French President Francois Hollande urged Europe's leaders on Thursday to lift an arms embargo on Syria to help rebels battling for nearly two years to overthrow President Bashar al-Assad's regime.
He spoke as London and Paris sought jointly to lift the embargo to enable them to arm the rebels, angering Damascus but drawing a cautious welcome from the opposition.
Arriving in Brussels for a two-day summit with EU leaders, Hollande told journalists: "We want Europeans to lift the arms embargo."
"We are ready to support the rebellion, so we are ready to go this far. We must take our responsibilities."
Opposition activists have called on London and Paris to provide heavy weaponry to tilt the balance in the two-year uprising.
Assad's government, like its key foreign ally Russia, said any such arms shipments would be a "flagrant violation" of international law.
Earlier, French Foreign Minister Laurent Fabius told France Info radio that Britain and France will ask "the Europeans now to lift the embargo so that the resistance fighters have the possibility of defending themselves."
Assad's government was receiving weapons from Iran and Russia which gave it an edge over the opposition, Fabius said.

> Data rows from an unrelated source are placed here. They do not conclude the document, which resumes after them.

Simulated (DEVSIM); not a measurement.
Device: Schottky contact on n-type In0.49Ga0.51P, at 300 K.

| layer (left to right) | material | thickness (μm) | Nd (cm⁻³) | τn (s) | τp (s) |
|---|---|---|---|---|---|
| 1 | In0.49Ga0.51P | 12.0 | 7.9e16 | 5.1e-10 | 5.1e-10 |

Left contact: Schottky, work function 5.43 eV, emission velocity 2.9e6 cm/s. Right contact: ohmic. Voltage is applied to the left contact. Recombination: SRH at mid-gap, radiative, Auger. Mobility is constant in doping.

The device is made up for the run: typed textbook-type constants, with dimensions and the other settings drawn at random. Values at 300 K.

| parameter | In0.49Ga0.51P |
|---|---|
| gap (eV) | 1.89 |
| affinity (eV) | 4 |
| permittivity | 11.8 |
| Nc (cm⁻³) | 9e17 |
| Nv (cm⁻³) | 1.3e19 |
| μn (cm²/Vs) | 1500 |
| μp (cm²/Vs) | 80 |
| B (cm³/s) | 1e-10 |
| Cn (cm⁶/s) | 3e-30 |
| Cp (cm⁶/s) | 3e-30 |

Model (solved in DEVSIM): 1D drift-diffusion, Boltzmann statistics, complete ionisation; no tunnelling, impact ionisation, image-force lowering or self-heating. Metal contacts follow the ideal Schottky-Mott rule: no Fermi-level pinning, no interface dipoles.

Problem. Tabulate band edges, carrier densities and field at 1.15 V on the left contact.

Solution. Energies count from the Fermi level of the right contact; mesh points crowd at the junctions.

He said Paris and London would press for quick new EU talks on the arms embargo, which was extended on 28 February for three months by EU foreign ministers, although such sanctions are constantly reviewed.
Fabius said the two governments were ready to go ahead with arms deliveries even without the support of their partners.
Hollande said France "must convince its European partners" to tip the balance by ending the embargo, although the issue was not on the agenda for the Brussels summit.
"We cannot allow a people to be massacred by a regime that for now does not want a political transition," he said.
At the February talks, ministers agreed to ease the embargo to enable any EU state to provide non-lethal aid or training to the insurgents. Britain quickly pledged armoured vehicles and protective clothing for the opposition.
When the Syria issue came up again at foreign ministers' talks on Monday, there were wide divisions, with many EU governments warning that supplying arms to the opposition would lead to an increase in violence.
Syria's main opposition bloc, the National Coalition, welcomed Fabius's comments, saying that Western arms deliveries were essential to the success of the uprising.
"We consider it a step in the right direction … Assad will not accept a political solution until he realises he is faced with a force that will defeat him," coalition spokesperson Walid al-Bunni told AFP.
"As long as the Europeans and the Americans do not arm the rebels, they are telling Assad to keep fighting," he said.
Syria's official SANA news agency reported that "in a flagrant violation of the principles of international law … Fabius has announced Paris and London's intention to provide weapons to terrorist groups in Syria."
Activists on the ground said it was vital that London and Paris provide the right sort of weaponry.
"The key question is what kind of weapons would France and Britain provide. We need heavy weapons, especially anti-tank and anti-aircraft weapons," said Ahmad al-Khatib, spokesman for the Syrian Revolution General Commission.
French officials said Paris was considering providing the rebels with ground-to-air missiles.
Doha-based analyst Salman Sheikh said the readiness of Britain and France to arm the rebels was "hugely significant."
"I think it shows the chapter of the last two years is certainly closed and now these countries are … looking to put in measures that actually are going to be much more effective on the ground."
The United Nations says at least 70,000 people have been killed in Syria since the uprising erupted in mid-March 2011.
Regime warplanes bombarded rebel positions across Syria on Thursday, a day on which violence cost at least 133 lives, almost equally divided between civilians, rebels and soldiers, the Syrian Observatory for Human Rights said.
Meanwhile, the UN's World Food Programme said the challenge of feeding millions of people in war-ravaged Syria has escalated as funds dry up.
It issued an urgent appeal for US$156 million in funding to meet plans to reach 2.5 million people inside Syria and more than one million refugees in neighbouring countries until June.